Active Learning and Annotation

July 31, 2015
Sanjoy Dasgupta | UC Sandiego
MSR India Summer School 2015 on Machine Learning

The “active learning” model is motivated by scenarios in which it is easy to amass vast quantities of unlabeled data (images and videos off the web, speech signals from microphone recordings, and so on) but costly to obtain their labels. Like supervised learning, the goal is ultimately to learn a classifier. But the labels of training points are hidden, and each of them can be revealed only at a cost. The idea is to query just a few labels that are especially informative about the decision boundary, and thereby to obtain an accurate classifier at significantly lower cost than regular supervised learning.
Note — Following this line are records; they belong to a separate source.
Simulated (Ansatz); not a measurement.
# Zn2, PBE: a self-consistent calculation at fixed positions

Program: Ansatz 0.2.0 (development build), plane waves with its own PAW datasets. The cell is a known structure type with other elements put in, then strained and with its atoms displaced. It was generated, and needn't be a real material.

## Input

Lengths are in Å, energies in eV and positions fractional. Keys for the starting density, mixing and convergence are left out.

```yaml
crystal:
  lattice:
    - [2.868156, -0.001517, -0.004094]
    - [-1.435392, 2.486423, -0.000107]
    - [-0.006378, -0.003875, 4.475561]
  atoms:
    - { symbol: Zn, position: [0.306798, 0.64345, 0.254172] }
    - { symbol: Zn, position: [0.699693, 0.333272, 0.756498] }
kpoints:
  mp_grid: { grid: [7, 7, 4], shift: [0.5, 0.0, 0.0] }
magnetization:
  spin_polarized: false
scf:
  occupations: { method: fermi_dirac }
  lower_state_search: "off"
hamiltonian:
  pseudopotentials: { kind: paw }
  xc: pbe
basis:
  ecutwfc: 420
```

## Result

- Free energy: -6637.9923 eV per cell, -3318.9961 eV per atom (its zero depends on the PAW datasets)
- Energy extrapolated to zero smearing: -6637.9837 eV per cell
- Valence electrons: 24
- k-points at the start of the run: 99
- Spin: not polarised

There are two distinct ways of conceptualizing active learning, which lead to rather different querying strategies. The first treats active learning as an efficient search through a hypothesis space of candidates, while the second has to do with exploiting cluster or neighborhood structure in data. This talk will show how each view leads to active learning algorithms that can be made efficient and practical, and have provable label complexity bounds that are in some cases exponentially lower than for supervised learning.

Speaker Details

“Sanjoy Dasgupta obtained his undergraduate degree from Harvard College in 1993. He worked for a year at Bell Laboratories and since then has been a graduate student at U.C. Berkeley, under the supervision of Umesh Vazirani. His thesis work, which will be completed this December, is motivated by the need for efficient and provably good learning algorithms for various commonly-used families of probability distributions.”